This is what happens after a 94-89 Game 5 Heat loss for a 4-1 ouster in the championship series. Must put the blame somewhere!

Exhale first. Take a breath. Take a couple.

First, it isn’t always only about you and your team.

The Heat has won three championships and had been this close to a fourth just three years earlier. Heat fans, by no sane measure, are long-suffering.

Denver? Yes. Denver won decisively and deservedly, Nikola Jokic minted his status as the NBA’s best all-round player, and fans of the Nuggets are celebrating the end of what was tied for the seventh-longest championship drought in the history of North America professional sports..
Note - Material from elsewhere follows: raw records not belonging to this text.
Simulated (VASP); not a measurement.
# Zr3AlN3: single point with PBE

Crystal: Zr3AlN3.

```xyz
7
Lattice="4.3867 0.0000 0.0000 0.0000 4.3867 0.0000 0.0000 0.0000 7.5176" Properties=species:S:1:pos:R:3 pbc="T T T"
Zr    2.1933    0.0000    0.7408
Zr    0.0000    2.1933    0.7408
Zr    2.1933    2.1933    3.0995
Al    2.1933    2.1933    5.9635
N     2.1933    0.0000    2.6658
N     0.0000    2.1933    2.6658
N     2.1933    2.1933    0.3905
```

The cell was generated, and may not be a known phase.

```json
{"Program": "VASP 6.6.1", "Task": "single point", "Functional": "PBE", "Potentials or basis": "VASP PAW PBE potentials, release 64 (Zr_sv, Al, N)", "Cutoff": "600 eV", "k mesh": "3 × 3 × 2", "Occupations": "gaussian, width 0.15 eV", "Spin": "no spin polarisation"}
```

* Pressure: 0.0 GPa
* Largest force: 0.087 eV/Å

“They are one hell of a basketball team,” Heat coach Erik Spoelstra credited the victor. “We couldn’t really find, obviously, enough solutions to be able to get us over the top.”

For the love of Dan Issel (!), the Nuggets had been 0-for-56 years on titles, the first nine as an ABA team. The only longer active droughts are the Cleveland Indians (76 years), Detroit Lions (67), Minnesota Vikings (63), Cleveland Browns (60), Buffalo Bills (59), Atlanta Falcons (58) and Toronto Maple Leafs (57).

“The job is done,” said Finals MVP Jokic, “we can go home now.”

So can the Heat, with heads high.

“We’ll look back at some point and say this was a great year and great run, but we can’t think that at the moment,” said Kyle Lowry.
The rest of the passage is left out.